Where Is This Place?

“Imagine a small state with a small population
let there be labor-saving tools
that aren’t used
let people consider death
and not move far
let there be boats and carts
but no reason to ride them
let there be armor and weapons
but no reason to employ them
let people return to the use of knots
and be satisfied with their food
and pleased with their clothing
and content with their homes
and happy with their customs
let there be another state so near
people hear its dogs and chickens
but live out their lives
without making a visit”

(Taoteching, verse 80, translation by Red Pine)

HUANG-TI says, “A great state is yang. A small state is yin.”

SU CH’E says, “Lao-tzu lived during the decline of the Chou, when artifice flourished and customs suffered, and he wished to restore its virtue through doing nothing. Hence, at the end of his book he wishes he had a small state to try this on. But he never got his wish.”

YAO NAI says, “In ancient times, states were many and small. In later times, they were few and great. But even if a great state wanted to return to the ancient ways, how could it?”

HO-SHANG KUNG says, “When sages govern great states, they think of them as small states and are frugal in the use of resources. When the people are many, sages think of them as few and are careful not to exhaust them.”

HU SHIH says, “With the advance of civilization, the power of technology is used to replace human labor. A cart can carry thousands of pounds, and a boat can carry hundreds of passengers. This is the meaning of ‘labor-saving tools.’”

WANG AN-SHIH says, “When the people are content with their lot, they don’t concern themselves with moving far away or with going to war.”

THE YICHING CHITZU says, “The earlier rulers used knots in their government. Later sages introduced the use of writing” (B.2).

WU CH’ENG says, “People who are satisfied with their food and pleased with their clothes cherish their lives and don’t tempt death. People who are content with their homes and happy with their customs don’t move far away. They grow old and die where they were born.”

CH’ENG HSUAN-YING says, “They are satisfied with their food because they taste the Tao. They are pleased with their clothing because they are adorned with virtue. They are content with their homes because they are content wherever they are. And they are happy with their customs because they soften the glare of the world.”
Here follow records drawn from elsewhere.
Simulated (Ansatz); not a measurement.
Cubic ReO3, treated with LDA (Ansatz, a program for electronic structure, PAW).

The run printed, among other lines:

TS’AO TAO-CH’UNG says, “Those who do their own farming and weaving don’t lack food or clothes. They have nothing to give and seek nothing. Why should they visit others?”

Red Pine wonders, “Where is this place?” And, I would have to echo him. In his penultimate verse, Lao-tzu is done (not literally, but figuratively). Lao-tzu imagined a better world for us all. One where people are content. Don’t get too caught up in the description, your mind may start raising all sorts of objections. And, Lao-tzu wasn’t interested in arguing. Lao-tzu’s point, I think, is that all these things, we don’t think we can live without, have failed in their purpose to make us content. Does Lao-tzu have a problem with labor-saving tools? Not at all. He says, “Let them be.” He just thinks we would be much happier if we had them, but never saw the need in using them. Boats and carts (in his time) had made life so much better. Look at how much easier it is to move people and products from place to place! Look at all your choices regarding food, regarding clothing, regarding homes, and even customs… You have so much! Yet, you don’t know how to enjoy them. Lao-tzu isn’t meaning to limit our choices. He is wanting us to be happy. Wouldn’t it be far better to have armor and weapons with no reason to ever employ them, than to live in a constant state of war? Lao-tzu did seem to think his dream of a people content could never be realized in a large state. This is why he envisioned a small one. The lesson I draw from today’s verse, “The reason you aren’t content isn’t because you have too many choices, it is because you aren’t satisfied with all that you have.”

Red Pine introduces the following with today’s verse:

HUANG-TI (27TH C. B.C.). Known as the Yellow Emperor, he was the leader of the confederation of tribes that established their hegemony along the Yellow River. Thus, he was considered the patriarch of Chinese civilization. When excavators opened the Mawangtui tombs, they also found four previously unknown texts attributed to him: Chingfa, Shihtaching, Cheng, and Taoyuan.

YAO NAI (1732-1815). One of the most famous literary figures of the Ch’ing dynasty and advocate of writing in the style of ancient prose. His anthology of ancient literary models, Kuwentzu Leitsuan, has had a great influence on writers and remains in use.

THE YICHING CHITZU (APPENDED JUDGMENTS ON THE BOOK OF CHANGES). Attributed to Duke Wen. The YICHING (BOOK OF CHANGES). Ancient manual of divination based on a system of hexagrams invented by Fu Hsi (ca. 3500 B.C.) with judgments attributed to Duke Wen and the Duke of Chou (c. 1200-1100 B.C.), and commentaries added some 600 years later, reportedly by Confucius.